Beefy Boxes and Bandwidth Generously Provided by pair Networks
P is for Practical
 
PerlMonks  

Comment on

( #3333=superdoc: print w/ replies, xml ) Need Help??
OK, I think far too little attention has been devoted to the sexeger(tm) (coined just a while back, it was recently trademarked by a numbered company out of New York in 2001 as applied to computer software -- though I'm not sure who would try to market a product with a name like that! ;) ... Also a patent is pending in the United States -- what's confusing is the application talks about "artistic license" and has a strange demonic looking camel stamp in the applicant space - odd really.)

As is explained on an unnamed saints website and previously brought to the attention of the monks, sexeger are primarily useful as a way to increase the speed of regular expression matches. It is demonstrated that a speed increase of many orders of magnitude is possible through the proper application of sexeger.

However, others may simply find it useful, in cases where obfuscation is desired or they wish to make their code even less maintainable, a sort of perl programming poison pill strategy. It's easy to demonstrate your mastery by listing your code backward, but not _exactly_ backward. See in sexeger speak, regular expressions preserve their grouping and other logical elements while reversing the strings in each element and where appropriate ordering them likewise in reverse. An inappropriate reversal is the character class. Due to their commutative-like properties, there is no need to reverse these classes. A better obfuscation strategy would be to take reoccuring classes and randomly permute their elements so as to make them harder to decipher at first glance and/or break out into sub-expressions.
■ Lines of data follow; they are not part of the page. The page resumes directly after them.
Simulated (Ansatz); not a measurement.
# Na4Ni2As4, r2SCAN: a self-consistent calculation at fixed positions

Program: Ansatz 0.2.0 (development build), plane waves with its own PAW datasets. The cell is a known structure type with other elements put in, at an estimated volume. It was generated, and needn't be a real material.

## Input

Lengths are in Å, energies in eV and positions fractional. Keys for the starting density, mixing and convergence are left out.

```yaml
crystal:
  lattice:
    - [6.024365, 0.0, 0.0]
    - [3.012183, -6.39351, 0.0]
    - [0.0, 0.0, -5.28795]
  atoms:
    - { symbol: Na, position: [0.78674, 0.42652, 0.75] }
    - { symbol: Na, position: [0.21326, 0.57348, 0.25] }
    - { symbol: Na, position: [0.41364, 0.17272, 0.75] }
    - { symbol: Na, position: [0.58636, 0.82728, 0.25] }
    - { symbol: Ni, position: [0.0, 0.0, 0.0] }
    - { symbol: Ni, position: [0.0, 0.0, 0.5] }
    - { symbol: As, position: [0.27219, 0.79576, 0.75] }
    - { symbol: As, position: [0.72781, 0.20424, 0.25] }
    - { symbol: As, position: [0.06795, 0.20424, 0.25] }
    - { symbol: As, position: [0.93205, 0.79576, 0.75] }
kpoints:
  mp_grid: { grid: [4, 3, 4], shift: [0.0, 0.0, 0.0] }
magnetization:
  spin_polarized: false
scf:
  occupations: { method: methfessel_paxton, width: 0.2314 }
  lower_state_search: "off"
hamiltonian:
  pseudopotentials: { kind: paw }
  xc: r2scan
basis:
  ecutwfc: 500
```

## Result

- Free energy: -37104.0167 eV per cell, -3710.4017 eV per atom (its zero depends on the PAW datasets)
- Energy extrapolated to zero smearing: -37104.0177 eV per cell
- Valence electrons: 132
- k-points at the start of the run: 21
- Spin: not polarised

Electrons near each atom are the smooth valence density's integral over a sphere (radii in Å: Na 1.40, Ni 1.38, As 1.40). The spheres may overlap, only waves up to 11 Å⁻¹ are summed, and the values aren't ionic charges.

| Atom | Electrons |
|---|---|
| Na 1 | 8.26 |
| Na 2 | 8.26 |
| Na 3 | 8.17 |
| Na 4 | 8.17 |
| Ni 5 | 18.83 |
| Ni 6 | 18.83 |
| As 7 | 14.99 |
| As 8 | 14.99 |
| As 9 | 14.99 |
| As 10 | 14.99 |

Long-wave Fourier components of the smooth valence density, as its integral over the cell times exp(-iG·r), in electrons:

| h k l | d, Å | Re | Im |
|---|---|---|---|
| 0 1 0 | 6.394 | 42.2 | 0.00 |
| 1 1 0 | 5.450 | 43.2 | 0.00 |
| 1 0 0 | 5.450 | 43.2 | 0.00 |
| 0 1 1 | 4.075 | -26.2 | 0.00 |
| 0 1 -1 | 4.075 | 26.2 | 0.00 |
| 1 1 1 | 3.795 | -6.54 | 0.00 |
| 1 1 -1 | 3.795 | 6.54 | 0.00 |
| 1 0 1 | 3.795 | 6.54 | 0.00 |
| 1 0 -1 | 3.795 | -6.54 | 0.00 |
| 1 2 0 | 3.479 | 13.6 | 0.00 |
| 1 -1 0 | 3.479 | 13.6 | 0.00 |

Now as explained, there are many cases where sexegers are apropos and helpful, however it has also come to my attention that there may similarly be cases, where employing them would benefit the cause of obfuscation more so than any performance increase:
#4p1s0: # Already optimal matching forward (?: a (?: ble | n(?:ce|t) | te | l ) | e (?: ment | n(?:ce|t) | r ) | i (?: ble | sm | ti | ve | ze | c ) | ment | ous? ) #4p0s1r: # No performance gains matching in reverse (?: (?: elb | (?:ec|t)n | et | l ) a | (?: tnem | (?:ec|t)n | r ) e | (?: elb | ms | it | ev | ez | c ) i | tnem | s?uo ) #4p1s0r: # Likewise this is not an optimal match, although: (?: ci | e (?: cn[ae] | lb[ai] | ta | vi | zi ) | iti | la | msi | re | suo | tn (?: eme? | [ae] ) | uo ) #4p0s1: # It's better than this: (?:ic|(?:[ae]nc|[ai]bl|at|iv|iz)e|iti|al|ism|er|ous|(?:e?me|[ae])nt +|ou)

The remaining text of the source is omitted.